Formative assessment
5 min- Pick ONE entry. Write one sentence stating what your essay would be ABOUT and one fact you already know.
- Place your name-tile on MG-10 status-of-class chart in the RESEARCH column.
Closure
3 min- Hold up your expert inventory.
- Predict: tomorrow we pick ONE topic and meet the INTRODUCTION.
Homework
12 min- At dinner tonight, share ONE expert topic with a family member. Ask them: 'What is one thing you would WANT TO KNOW about my topic?' Bring back that question on a sticky note — it may shape your essay.
Exercises in this lesson
Differentiation
- Pre-printed inventory with 3 entries already outlined (hobbies / pets / places)
- Expert-topic prompt-prime photo cards available at every table
- Adult-mediated brainstorm at the back table for children who freeze on open prompts
- Add a 'topic I want to BECOME expert on' second column — a research seed for the spring's two-source essay.
- Map ONE entry into the MG-2 5-box planner as a preview of lessons 2-3.
- Bilingual inventory labels
- Inventory share in home language first, then English
- Tactile prompt-cards for non-readers
- Drawing-only inventory (no writing required day 1)

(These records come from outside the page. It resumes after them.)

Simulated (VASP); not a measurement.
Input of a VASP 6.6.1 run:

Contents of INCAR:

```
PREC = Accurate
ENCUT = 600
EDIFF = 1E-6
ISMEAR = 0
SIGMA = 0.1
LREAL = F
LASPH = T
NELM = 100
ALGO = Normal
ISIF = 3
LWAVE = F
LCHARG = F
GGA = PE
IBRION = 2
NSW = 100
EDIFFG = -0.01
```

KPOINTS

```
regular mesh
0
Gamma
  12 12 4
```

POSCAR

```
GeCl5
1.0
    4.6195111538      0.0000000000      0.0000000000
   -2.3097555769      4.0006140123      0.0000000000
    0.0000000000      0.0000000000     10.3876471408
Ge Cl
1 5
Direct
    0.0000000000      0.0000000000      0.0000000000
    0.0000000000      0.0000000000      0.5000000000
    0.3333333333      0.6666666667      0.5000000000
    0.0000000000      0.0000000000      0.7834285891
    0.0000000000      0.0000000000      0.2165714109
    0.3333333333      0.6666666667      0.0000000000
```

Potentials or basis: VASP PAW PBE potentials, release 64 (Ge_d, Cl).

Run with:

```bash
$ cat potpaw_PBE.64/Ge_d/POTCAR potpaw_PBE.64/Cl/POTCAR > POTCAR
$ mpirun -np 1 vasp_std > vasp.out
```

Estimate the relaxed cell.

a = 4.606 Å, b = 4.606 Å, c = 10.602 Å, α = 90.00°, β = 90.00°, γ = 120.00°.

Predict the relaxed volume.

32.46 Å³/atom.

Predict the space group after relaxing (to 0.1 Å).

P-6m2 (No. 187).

- Reduced target: 3 entries total
- Adult scribe for entry labels
Teacher notes
The expert inventory is the spring analog of the fall heart-map — the single most important artifact of the term. Children who freeze on 'pick a topic' have a topic bank to mine. Children who finish early have a bank for the NEXT essay. Keep inventories stapled inside the writer's notebook front cover. Watch for two issues: (1) entries that are too broad ('animals') — push toward specificity ('the four jellyfish species at the New England Aquarium'); (2) entries about topics the child WANTS to learn but does not yet know — those go in the optional 'become-expert' second column and become research-arc topics in weeks 7-12. The status-of-class chart must be referenced every workshop block — moving the name-tile is the daily metacognitive move that anchors the writing process.